Leonardo announced Friday that its Falco Xplorer S/N0001 had successfully landed back at Trapani Air Force base on January 15 following a 60-minute flight over the Gulf of Trapani.
The drone, unveiled to the public at the Paris Air Show last year, is the third variation in the Falco family and is designed to provide multi-sensor surveillance support to military and civil customers to assist in “governmental missions such as border patrolling, coastal watch, illegal immigration prevention, law enforcement, critical infrastructures surveillance” and more, Leonardo noted in its brochure for the Falco Xplorer.
According to the defense company, the drone will now be put to the test in a series of flight campaigns to gauge the performability of its “state of the art” Remotely-Piloted Air System’s (RPAS) purported 24-hour endurance, payload threshold of up to 350 kilograms and maximum takeoff weight of around 1,180 kilograms.
“These campaigns will also certify the Falco Xplorer against NATO’s airworthiness STANAG 4671, dramatically expanding the territory over which it can operate,” Leonardo said in its January 17 release, referring to a NATO Standardized Agreement on unmanned aerial vehicles.
“It features a powerful sensor suite, which includes the Company’s Gabbiano T-80 multi-mode
surveillance radar, its SAGE electronic intelligence system, an automatic identification system for maritime missions and an Electro-Optical (EO) turret,” the defense company said.

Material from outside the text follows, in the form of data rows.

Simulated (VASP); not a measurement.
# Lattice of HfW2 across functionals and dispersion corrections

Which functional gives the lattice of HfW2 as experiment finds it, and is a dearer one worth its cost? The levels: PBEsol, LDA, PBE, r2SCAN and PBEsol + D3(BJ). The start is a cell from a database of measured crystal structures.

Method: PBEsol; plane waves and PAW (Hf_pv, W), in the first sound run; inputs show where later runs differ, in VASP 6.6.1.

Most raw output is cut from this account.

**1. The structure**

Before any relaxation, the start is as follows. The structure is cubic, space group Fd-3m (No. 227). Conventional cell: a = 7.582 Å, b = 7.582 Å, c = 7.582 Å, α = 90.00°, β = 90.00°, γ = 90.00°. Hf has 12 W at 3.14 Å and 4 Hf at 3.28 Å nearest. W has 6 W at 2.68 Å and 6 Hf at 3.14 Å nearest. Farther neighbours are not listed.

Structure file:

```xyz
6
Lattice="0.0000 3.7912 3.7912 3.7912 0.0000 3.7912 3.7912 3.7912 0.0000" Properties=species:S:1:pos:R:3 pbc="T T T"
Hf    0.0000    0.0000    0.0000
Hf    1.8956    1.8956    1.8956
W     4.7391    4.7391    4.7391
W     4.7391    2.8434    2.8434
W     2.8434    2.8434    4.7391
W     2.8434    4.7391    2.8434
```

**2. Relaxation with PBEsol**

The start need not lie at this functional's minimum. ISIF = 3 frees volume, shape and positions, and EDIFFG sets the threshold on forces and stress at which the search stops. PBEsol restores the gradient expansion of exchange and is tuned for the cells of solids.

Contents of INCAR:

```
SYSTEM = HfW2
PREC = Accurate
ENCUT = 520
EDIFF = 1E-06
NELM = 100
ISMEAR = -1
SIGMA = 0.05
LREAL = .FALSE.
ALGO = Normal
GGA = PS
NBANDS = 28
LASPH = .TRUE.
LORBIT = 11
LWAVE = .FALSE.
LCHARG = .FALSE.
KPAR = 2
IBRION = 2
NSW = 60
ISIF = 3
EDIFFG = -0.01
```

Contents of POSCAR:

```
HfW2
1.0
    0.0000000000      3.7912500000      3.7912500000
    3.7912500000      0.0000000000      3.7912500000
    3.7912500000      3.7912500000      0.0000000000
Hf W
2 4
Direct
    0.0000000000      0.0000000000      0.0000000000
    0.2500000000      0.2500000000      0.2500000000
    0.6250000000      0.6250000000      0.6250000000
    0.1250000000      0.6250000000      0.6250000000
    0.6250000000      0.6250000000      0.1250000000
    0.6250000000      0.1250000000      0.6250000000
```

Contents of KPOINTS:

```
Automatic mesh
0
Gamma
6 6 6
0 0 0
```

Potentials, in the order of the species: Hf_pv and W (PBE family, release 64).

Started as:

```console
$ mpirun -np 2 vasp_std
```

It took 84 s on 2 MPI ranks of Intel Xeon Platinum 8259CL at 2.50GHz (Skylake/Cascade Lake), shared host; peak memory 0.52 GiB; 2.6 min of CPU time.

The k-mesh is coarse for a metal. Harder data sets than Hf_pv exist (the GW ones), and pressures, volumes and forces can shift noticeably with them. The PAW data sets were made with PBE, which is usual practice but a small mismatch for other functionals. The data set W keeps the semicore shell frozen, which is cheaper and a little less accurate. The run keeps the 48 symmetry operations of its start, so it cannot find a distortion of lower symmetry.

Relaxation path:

The aircraft is also capable of being equipped with a hyperspectral sensor, which allows the Falco Xplorer to monitor matters related to agricultural development and pollution.
Previous Falco models, including the Falco and Falco EVO - which boasts an endurance of over 20 hours and has a maximum payload of around 100 kilograms - have been used by the United Nations and Frontex, the European border and coast guard agency.
According to a July 2019 press release from Leonardo, the Falco EVO assisted in an operation which identified the transfer of some 81 “illegal migrants” from a mothership to a smaller boat in the Mediterranean Sea on June 20, 2019. The Falco EVO, along with other assets of the Frontex Maritime Aerial Surveillance project, kept watch over the vessel until it was ultimately seized by Italian authorities.
Leonardo highlighted that its latest Falco model is not subject to restrictions related to the International Traffic in Arms Regulations, meets Missile Technology Control Regime (MTCR) class II requirements and is therefore “readily exportable around the world.”